Monday, May 20, 2013

Second Shade of Grey--Bach Piano Transcriptions

The second shade of grey takes us to the father, or perhaps mother, of it all, Johann Sebastian Bach. And it takes us, specifically, to his lyric, or song-like side.
It’s a good way to know Bach, to start to understand him. Because yes, he can be the most cerebral, the most theoretical of composers; he’s a composer that every mathematician loves. But make no mistake about it, he’s also a composer who is surprisingly song-like, who can just deliver up a beautiful melody, something you’ll sing all day.
He was also a guy who was a church musician, so he knew how to serve up, and then dress up, a simple hymn. But let’s go back.
He was born in 1685 in Eisenach, a town in Germany, into a family of musicians. His father was director of the musicians in the town, all his uncles were professional musicians. One of them, Johann Cristoph Bach, took Bach in at age ten when his father died (his mother had died eight months earlier), and introduced him to the organ. Bach then attended the St. Michael’s School in Lüneburg, graduated, and then obtained a position as a court musician in the chapel of Duke Ernst of Weimar. He did that for a few years, grew a bit dissatisfied and decided to take a hike.
Literally—he walked 250 miles to go see one of the finest composers of the day, Dieterich Buxtehude in the northern town of Lübeck. Right, that went well enough, and Bach might have been Buxtehude’s successor, but there was a little catch: he had to marry Buxtehude’s daughter—it was a bit like a fairy tale, or at any rate a package deal.

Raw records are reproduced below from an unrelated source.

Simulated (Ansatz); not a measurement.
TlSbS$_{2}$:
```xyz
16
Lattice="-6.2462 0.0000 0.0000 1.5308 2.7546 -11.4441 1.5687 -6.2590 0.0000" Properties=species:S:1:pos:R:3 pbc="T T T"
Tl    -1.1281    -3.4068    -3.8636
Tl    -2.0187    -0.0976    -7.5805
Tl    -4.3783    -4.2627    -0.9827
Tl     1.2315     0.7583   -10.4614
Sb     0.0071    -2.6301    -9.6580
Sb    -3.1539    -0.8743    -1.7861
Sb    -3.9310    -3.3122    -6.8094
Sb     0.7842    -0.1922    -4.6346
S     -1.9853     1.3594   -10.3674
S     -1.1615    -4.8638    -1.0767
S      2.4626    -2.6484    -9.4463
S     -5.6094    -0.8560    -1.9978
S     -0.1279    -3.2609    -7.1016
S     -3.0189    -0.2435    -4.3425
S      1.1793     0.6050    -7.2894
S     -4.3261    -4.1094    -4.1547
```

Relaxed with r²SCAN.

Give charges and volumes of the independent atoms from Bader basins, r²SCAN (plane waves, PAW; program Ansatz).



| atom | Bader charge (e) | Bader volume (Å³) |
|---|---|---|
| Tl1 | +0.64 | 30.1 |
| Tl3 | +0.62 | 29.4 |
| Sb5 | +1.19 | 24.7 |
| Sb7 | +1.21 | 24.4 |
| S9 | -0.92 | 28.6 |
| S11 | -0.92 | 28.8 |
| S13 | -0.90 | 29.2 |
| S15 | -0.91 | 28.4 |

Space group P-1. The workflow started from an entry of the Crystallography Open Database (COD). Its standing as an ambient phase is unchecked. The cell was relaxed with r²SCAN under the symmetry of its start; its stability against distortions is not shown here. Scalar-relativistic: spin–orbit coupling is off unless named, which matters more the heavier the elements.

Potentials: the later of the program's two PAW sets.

So Bach, presumably again by foot, married his second cousin, and hoofed it to Mülhausen, where he spent a couple of years. In 1708, Bach returned to Weimar, where he began a long career of composing, as well as directing the musicians of the ducal court. He next moved to Köthen, where his employer is a Calvinist; here Bach would write most of his secular compositions. Finally, in 1723, he was appointed director of music in two important churches in Leipzig, which had an important university.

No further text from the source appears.